He has had no formal training, grew up with parents of the ‘cook it ’til it’s grey’ school and had no exposure to ‘real food’ until he began working in advertising. He quickly caught on to the ‘hot lunch’ idea, and has had lunch in a restaurant nearly every working day for the past twenty five years, in the early days going home to replicate what he’d eaten at lunch.

Then, like many things in his life, food became somewhat of an obsession, cooking dinners of a dozen courses for friends, persuading his girlfriend and her mates to wear lingerie to dinner in exchange for his cooking (a stroke of genius), trips to France and Italy, clocking up over thirty Michelin stars in one adventure alone.

And the travel gave birth to the food writing, which has been his ‘professional hobby’ since the late eighties, having written for Australian Gourmet Traveller,Vogue Entertaining, BRW, the Sun Herald, SMH Good Living and the SMH Good Food Guide.

He has written the Great Aussie Barbeque Cookbook and The Great Aussie Bloke book and has two more in the pipeline. He is still cooking more than ever and teaching his 9 year old daughter.

In his early teens he did deals with the school rugby coaches to play prop in the Cs if he could play 5\8 in the Ds, Es and\or Fs.

He captain coached Macquarie Uni colts at the age of 18 because there was no one else to do it (and because the captain coach got to choose his position), and 4th grade the next year for the same reasons. He went on to play 208 games for Macquarie, without ever making 1st grade – a club record. He scored less than a dozen tries in all those games, a number which still topped his tackle count. He also won three best on-field actor awards – another record.
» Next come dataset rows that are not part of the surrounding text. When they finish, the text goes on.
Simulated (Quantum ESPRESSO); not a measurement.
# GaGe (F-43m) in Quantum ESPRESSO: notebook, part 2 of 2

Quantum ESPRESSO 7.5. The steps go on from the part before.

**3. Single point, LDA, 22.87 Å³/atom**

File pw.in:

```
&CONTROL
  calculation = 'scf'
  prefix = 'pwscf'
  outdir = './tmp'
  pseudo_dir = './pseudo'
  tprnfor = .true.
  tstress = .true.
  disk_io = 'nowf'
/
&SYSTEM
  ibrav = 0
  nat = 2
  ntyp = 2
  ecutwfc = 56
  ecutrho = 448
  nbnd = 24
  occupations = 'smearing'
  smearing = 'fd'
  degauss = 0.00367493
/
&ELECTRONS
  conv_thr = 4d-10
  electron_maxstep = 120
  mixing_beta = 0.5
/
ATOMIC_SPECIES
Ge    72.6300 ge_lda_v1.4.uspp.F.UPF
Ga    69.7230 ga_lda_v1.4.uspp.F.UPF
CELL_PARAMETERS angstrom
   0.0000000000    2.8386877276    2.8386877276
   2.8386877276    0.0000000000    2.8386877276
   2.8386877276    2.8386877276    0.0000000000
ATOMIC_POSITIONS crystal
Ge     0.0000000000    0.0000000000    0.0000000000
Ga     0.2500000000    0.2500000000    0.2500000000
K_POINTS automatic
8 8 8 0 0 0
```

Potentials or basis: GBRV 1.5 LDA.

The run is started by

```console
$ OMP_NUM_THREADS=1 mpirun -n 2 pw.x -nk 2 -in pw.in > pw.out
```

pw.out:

In Melbourne, he played two seasons of over 35s, being made captain after only two games because it was easier than trying to shut him up.

He played his last game aged 37, at the fleet footed weight of 17 stone four in the old money, a terrifying sight at 5\8 in more ways than one.

He now plays from the relative safety of a leather lounge, metres from a very large TV.

Kim Terakes is not a professional chef, but he is a much better cook than he was a rugby player.